State law allows direct election of the mayor under Prop 1
Tuesday, September 17, 2013
The column written by Battle Ground City Councilors Michael Ciraulo and Adrian Cortes was interesting commentary but plainly wrong when they state: “[i]n July 2013 a majority coalition arbitrarily changed our form of government…” The Battle Ground City Council cannot change their form of government. That takes a vote of the people. My understanding of what Ciraulo and Cortes are upset about is the procedures the Battle Ground Council adopted to elect their mayor. They don’t make any complaints about their city management, in fact they seem to compliment it.
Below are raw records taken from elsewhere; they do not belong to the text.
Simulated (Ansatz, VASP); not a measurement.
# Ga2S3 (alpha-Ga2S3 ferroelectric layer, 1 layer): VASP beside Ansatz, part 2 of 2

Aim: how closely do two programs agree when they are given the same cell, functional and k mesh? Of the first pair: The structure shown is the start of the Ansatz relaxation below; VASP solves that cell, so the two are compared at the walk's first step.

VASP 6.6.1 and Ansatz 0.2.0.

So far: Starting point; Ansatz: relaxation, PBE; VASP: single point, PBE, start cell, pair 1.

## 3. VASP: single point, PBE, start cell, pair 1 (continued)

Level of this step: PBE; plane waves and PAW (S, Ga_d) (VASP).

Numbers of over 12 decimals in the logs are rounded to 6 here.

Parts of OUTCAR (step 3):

Likewise, the centerpiece of the opponents of Proposition 1 in Washougal is whether the mayor is directly elected by the voters or not. They don’t say much of anything about how the mayor’s duties differ between Washougal’s system and city manager systems like Battle Ground’s. They don’t discuss what professional management a city manager system brings to a city or how it might be an improvement over the amateur management of a part-time mayor. They just want you to think that all this does is take away the voters’ power to elect the mayor.
But Washougal voters can elect their Mayor under Proposition 1.
State law provides an option for direct voter election of the mayor if the council manager form passes and the voters decide they want to resume electing their mayor directly. I am in a pretty unique position to give Washougal voters that choice and as soon as possible. Consider this column my commitment to doing that.
Some council manager cities already elect their mayors directly. In Washington State manager cities Vancouver, Tacoma, and Olympia the voters elect the mayor. Vancouver and Tacoma operate under city charters. Olympia operates as a code city manager city as Washougal would become if Proposition 1 passes.
Moving to direct election of the mayor would be done in two steps after Proposition 1 passes. First, the council would place on the ballot a measure under Revised Code of Washington Section 35A. 13.033, which, if passed by the voters, would have the effect of direct voter election of the mayor. That measure would probably be voted on in November 2014. I commit to working with my fellow councilors to putting such a measure on the ballot. If the measure passed, it would designate Council Position One as Chairman of the Council and the person elected by the voters to that newly-designated position would receive the title of Mayor but without the administrative and management duties the current mayor has. The mayor would be directly elected but would not have veto power, control over information staff provides to council, or use of city resources.
The second step would be my resignation from the council. I hold Position One on the Council. But I am not interested in being Mayor. I am interested, however, in having the voters decide who the mayor is as quickly as possible. Since I hold the position that could be designated mayor under the manager system (and am unopposed for retention to the position this Fall), I can play a part in making direct election of the mayor happen sooner rather than later. I will time my resignation from my council seat to make election of the mayor possible in November, 2015.
We have received a preliminary opinion from Municipal Research Services that a special election for Position One after it has been designated the Mayor’s position, could be an election for a new Mayor under the council manager system. If the MRSC opinion stands, Proposition 1 passes, and the voters determine to directly elect the Mayor in November 2014, I will resign my position so the voters can directly elect the Mayor in 2015. I believe my resignation would have to take place by sometime in May of 2015.
I have enjoyed being a Councilor and do not want to resign. But I am willing to step aside for the good of the community if they want to continue to directly elect the mayor—as I hope they would. My stepping aside would mean that we would have a council-appointed mayor for only a two-year transition under the new system.
This is the best for Washougal.
Brent Boger is a member of the Washougal City Council.